@@ArnabChatterjee-ni9qy ya i did its just that you know tantheta=-1/a so then u gotta do the trig stuff by squaring both sides unless im missing an easier way
@@hjker Make a right angle triangle with sides a,1 and sqrt(1+a^2). now since tan is negative, either sin or cos is negative. Take accordingly as the sign of distance and information of location of point
Sorry Ellie. you lost me at "just a bit of manipulation" at 5:38. Would you be kind enough to explain the steps involved please? In particular, I don't get how you got the implied identity -xb/a = +1/a^2 in the fifth equation down, or am I missing something obvious here?
Indeed her argument doesn't work. Instead, once you get to (a-x_b)^2*(1+1/a^2) = d^2, simply divide both sides by (1+1/a^2), then take the square root and you're done.
@@amritlohia8240 I think you're right, but it was the step immediately before that I didn't get - how you get to (a-x_b)^2*(1+1/a^2) = d^2 in the first place.
@@Treviscoe Oh - for that, we have (x_b-a)^2 + (y_b-a^2/2)^2 = d^2 from the distance condition, and now substituting y_b = -x_b/a + 1 + a^2/2 from the equation of the normal gives (x_b-a)^2 + (-x_b/a+1+a^2/2-a^2/2)^2 = d^2, i.e. (x_b-a)^2+(1-x_b/a)^2 = d^2. Now rewrite 1-x_b/a as (a-x_b)/a, so we get (x_b-a)^2+(a-x_b)^2/a^2 = d^2, and since the square of a number is the same as the square of its negative, we can change this to (x_b-a)^2+(x_b-a)^2/a^2 = d^2. Finally, factoring out (x_b-a)^2 gives (x_b-a)^2*(1+1/a^2) = d^2.
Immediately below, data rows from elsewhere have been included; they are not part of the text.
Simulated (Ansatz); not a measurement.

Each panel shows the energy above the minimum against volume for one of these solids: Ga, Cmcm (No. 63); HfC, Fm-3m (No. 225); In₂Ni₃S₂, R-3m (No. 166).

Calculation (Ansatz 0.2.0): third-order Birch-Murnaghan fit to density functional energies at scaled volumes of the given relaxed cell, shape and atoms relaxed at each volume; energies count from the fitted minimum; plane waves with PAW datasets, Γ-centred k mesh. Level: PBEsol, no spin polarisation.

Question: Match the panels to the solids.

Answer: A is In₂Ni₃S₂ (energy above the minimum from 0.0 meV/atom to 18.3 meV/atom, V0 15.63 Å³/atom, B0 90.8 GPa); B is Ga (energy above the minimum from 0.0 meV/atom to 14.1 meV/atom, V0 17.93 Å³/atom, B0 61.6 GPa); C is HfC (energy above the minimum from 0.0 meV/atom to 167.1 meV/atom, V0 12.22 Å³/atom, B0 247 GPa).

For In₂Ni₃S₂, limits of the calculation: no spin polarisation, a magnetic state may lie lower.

Any good books you could recommend for those of us who have forgotten/never really gotten the hand of this? I’ve noticed most books just tend to throw problems at you instead of actually establishing the rules/explaining properly.
1st step: you use the fact that AB and the tangent at A are perpendicular, etc, you find the equation of the tangent at A (using calculus), you do the dot product of the vector between B= (x, y) and A = (a, 1/2 a^2), etc any vector having the same slope as the tangent, etc...set it equal to zero, etc...then find what x and y have to be if the length of this vector is d, etc, you know, setting sqrt( x-coordinate^2 + y-coordinate^2)=d, etc...should be able to find x and y from all that, maybe there is a simpler way, that's what came to mind, lol...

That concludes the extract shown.